In March 2006, my best friend and former roommate Avi Zaffini shipped out for Iraq. Avi and I have been friends since I was in seventh grade. You see, Avi is now a United States Marine, but I remember when he was a chubby slow fourteen-year-old who looked more like the Pillsbury Dough Boy than an elite warrior. Avi writes and thinks about timeless ideas with a passion and precision that most people envy, but I remember when he could barely write a coherent paragraph. Avi has a deep and balanced faith in God that informs and directs his life, yet I remember when he was a know-it-all teenager with a judgmental attitude that I could barely stand. Avi has a wonderful relationship with his beautiful girlfriend Megan. Everyone says they are going to get married, yet I remember when Avi was in middle school. His idea of romantic evening with Megan was chasing her around the park at our school cookout. He has only loved one girl, and I have a feeling he got it right the first time. Yes, I have a long memory of Avi. A lot has changed about him for the better. Now, I am faced with the fact that he might turn into a memory. The progress might stop. He could be killed in Iraq. He might die in a war we both support.
We both agree the war in Iraq is worth fighting. The anti-war crowd would say Avi is putting his life in danger for a lie. Avi does not understand it that way. He had this to say about weapons of mass destruction in Iraq: “The fact that they were not found does not take away the fact that the Iraqi government would not have hesitated to themselves use or assist others in using those heinous weapons against us.” It seems apparent to both of us that the war in Iraq has become the central front in the war on terror, and terrorism must be defeated with military power. Avi explains, “It is only by the terrible, swift sword of military strikes that this horrible travesty of terrorism will be curbed. Iraq proves that there is a time for peace and a time for war.” Avi sees the world through Marine’s eyes, in black and white. There is no room for shades of gray in combat. The terrorists in Iraq need to be destroyed, and he is willing to do it. It is easy to defend the war while discussing it in the safety of a dorm room in peaceful Ashland, Ohio with the danger of combat half a world away. The debate over the war becomes more personal when your best friend is dodging bullets in that war.
Avi and I have had a long and deep friendship. We played football and basketball in our school’s parking lot. We went to numerous sleepovers together. We talked about girls together. We suffered through Latin class together. We have done everything from sweat together to talk about our dreams together. His zeal for and dedication to the Marine Corps is a big part of the reason that I want to be a Marine Officer. His job is to fight and possibly die for our country. The fact is many Marines have died in Iraq, and his job is even more dangerous than most. He is a Field Military Policemen. For civilian readers, that means he will be sitting on top of a Humvee in a convoy manning a 50 caliber machine gun. This is not an easy job. Avi is actually fighting for our cause. He may lose his life. I honor that. I think it is noble and good. However, I am supposed to be the best man in his wedding. We are supposed to be friends for life. I pray to God that he will come back safely. I think he will. He is smart, tough, and has a beautiful girlfriend who gives him every reason to live. In a perfect world, he would be able to do his duty, and we would be friends for decades to come. Our world, however, is not perfect; I cannot know for sure if he will come home safely. I have to deal with the fact that the war I believe in may kill my best friend.

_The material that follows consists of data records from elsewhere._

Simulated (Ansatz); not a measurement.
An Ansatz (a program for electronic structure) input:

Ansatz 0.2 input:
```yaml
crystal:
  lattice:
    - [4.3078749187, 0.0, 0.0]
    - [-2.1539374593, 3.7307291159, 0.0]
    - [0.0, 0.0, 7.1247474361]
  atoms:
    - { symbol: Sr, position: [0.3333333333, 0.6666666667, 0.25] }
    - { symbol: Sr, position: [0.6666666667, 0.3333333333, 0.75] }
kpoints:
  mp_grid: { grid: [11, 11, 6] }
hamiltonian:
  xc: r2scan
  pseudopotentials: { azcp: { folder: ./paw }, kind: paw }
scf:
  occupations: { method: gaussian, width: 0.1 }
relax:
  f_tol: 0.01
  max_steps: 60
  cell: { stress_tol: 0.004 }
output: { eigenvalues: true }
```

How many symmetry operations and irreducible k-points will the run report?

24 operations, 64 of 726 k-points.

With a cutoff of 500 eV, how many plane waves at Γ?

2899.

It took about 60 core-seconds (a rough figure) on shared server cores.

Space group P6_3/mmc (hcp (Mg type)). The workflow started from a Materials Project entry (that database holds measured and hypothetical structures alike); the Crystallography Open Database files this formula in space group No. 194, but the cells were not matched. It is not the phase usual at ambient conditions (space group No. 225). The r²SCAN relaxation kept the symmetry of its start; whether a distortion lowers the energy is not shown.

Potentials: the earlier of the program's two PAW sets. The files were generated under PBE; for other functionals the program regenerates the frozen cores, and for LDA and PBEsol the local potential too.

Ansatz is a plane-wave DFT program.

There are no easy answers to the nightmare scenario I have described. I know it is a reality for the friends and families of thousands of American soldiers and Marines who have died in Iraq. There are probably hundreds of guys in my position, who were supposed to be the best man, who are supposed to be friends for decades. Moms and Dads are not supposed to bury their sons, but they do. Little brothers are not supposed to clutch flags taken from their older brothers’ coffins, but they do. Fiancées are not supposed to cancel their wedding to plan a funeral, but they do. It happens almost every day. These seem to be injustices. The world is not working the way it should; yet I still believe the sacrifice of life for a just cause is not an injustice.
Jesus says in John’s Gospel that, “Greater love hath no man than this, that a man lay down his life for his friends.” Maybe Avi’s willingness to sacrifice himself for the sake our country and the cause we support is the ultimate act of friendship. If Avi is killed, it is a tragedy, but it is also a triumph of friendship. His loss would not be a victory for the hate the terrorists have for America and progress of freedom in Iraq. It would instead be a proclamation of Avi’s love for his friends, his family, and his country. Hopefully, Avi will not have to commit the ultimate act of love and friendship. I have these words for Avi. Keep your head down man. We all love you. It seems inadequate, when compared to how much you love us.
James Kresge is a junior from Galena, Ohio majoring in political science and history.